In another approach, the aluminum alloy is an Al—Cr—Fe alloy, the aluminum alloy comprising at least chromium and iron as alloying elements. In one embodiment, the aluminum, chromium and iron contents are controlled such that the alloy contains 0.5 to 6.5 wt. % Cr, 0.5 to 6.5 wt. % Fe, the balance being aluminum, optional additions, and unavoidable impurities, where Fe≤−0.1002Cr²−0.0637Cr+6.35, and where Fe≥−0.335Cr²−0.294Cr+6.73. Such requirements may facilitate production of chromium and iron containing aluminum alloy products having the fine eutectic-type structure. Intermetallic phases included in these products may include one or more of Al₁₃Fe₄, and Al₇Cr, among others.
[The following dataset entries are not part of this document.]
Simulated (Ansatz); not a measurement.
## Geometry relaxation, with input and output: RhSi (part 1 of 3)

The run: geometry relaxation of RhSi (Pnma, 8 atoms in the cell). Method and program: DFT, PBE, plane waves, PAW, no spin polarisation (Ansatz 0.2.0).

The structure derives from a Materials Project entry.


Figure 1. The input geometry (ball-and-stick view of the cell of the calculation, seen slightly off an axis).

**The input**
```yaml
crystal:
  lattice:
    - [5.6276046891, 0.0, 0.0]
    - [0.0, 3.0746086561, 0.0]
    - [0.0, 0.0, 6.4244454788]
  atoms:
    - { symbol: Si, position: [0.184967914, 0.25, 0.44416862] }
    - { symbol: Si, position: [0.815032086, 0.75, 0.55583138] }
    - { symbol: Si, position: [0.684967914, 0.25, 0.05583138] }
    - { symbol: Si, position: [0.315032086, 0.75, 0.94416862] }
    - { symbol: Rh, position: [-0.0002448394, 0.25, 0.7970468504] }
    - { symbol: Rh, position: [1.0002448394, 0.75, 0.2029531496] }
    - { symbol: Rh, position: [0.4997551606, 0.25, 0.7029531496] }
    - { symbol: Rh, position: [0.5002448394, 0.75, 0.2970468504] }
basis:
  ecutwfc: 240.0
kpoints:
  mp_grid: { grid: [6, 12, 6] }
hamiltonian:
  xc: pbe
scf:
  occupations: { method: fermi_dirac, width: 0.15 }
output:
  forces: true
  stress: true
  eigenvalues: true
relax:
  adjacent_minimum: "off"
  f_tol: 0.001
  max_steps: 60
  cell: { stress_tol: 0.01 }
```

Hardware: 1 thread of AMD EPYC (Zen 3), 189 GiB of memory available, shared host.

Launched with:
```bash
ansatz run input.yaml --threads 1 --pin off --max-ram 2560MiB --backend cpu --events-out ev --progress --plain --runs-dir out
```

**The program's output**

In another approach, the aluminum alloy is an Al—Fe—Mn—Si alloy, the aluminum alloy comprising at least iron, manganese, and silicon as alloying elements. In one embodiment, the aluminum, manganese and iron contents are controlled such that the alloy contains at least 0.5 wt. % Fe, at least 0.5 wt. % Mn, and 4 to 20 wt. % Si, where the amount of (Fe+Mn) is from 2 to 17 wt. %, and where Mn/Fe is from 0.05 to 2, the balance being aluminum, optional additions, and unavoidable impurities. Such requirements may facilitate production of manganese, iron, and silicon containing aluminum alloy products having the fine eutectic-type structure. Intermetallic phases included in these products may include one or more of Al₁₂(Fe,Mn)₃Si, Al₉Fe₂Si₂, among others. In another embodiment, the aluminum, manganese and iron contents are controlled such that the alloy contains at least 0.5 wt. % Fe, at least 0.5 wt. % Mn, and 7 to 15 wt. % Si, where the amount (Fe+Mn) is from 4 to 13 wt. %, and where Mn/Fe is from 0.05 to 2, the balance being aluminum, optional additions, and unavoidable impurities. In yet another embodiment, the aluminum, manganese and iron contents are controlled such that the alloy contains at least 0.5 wt. % Fe, at least 0.5 wt. % Mn, and 10 to 12 wt. % Si, where the amount of (Fe+Mn) is from 8 to 11 wt. %, and where Mn/Fe is from 0.05 to 2, the balance being aluminum, optional additions, and unavoidable impurities.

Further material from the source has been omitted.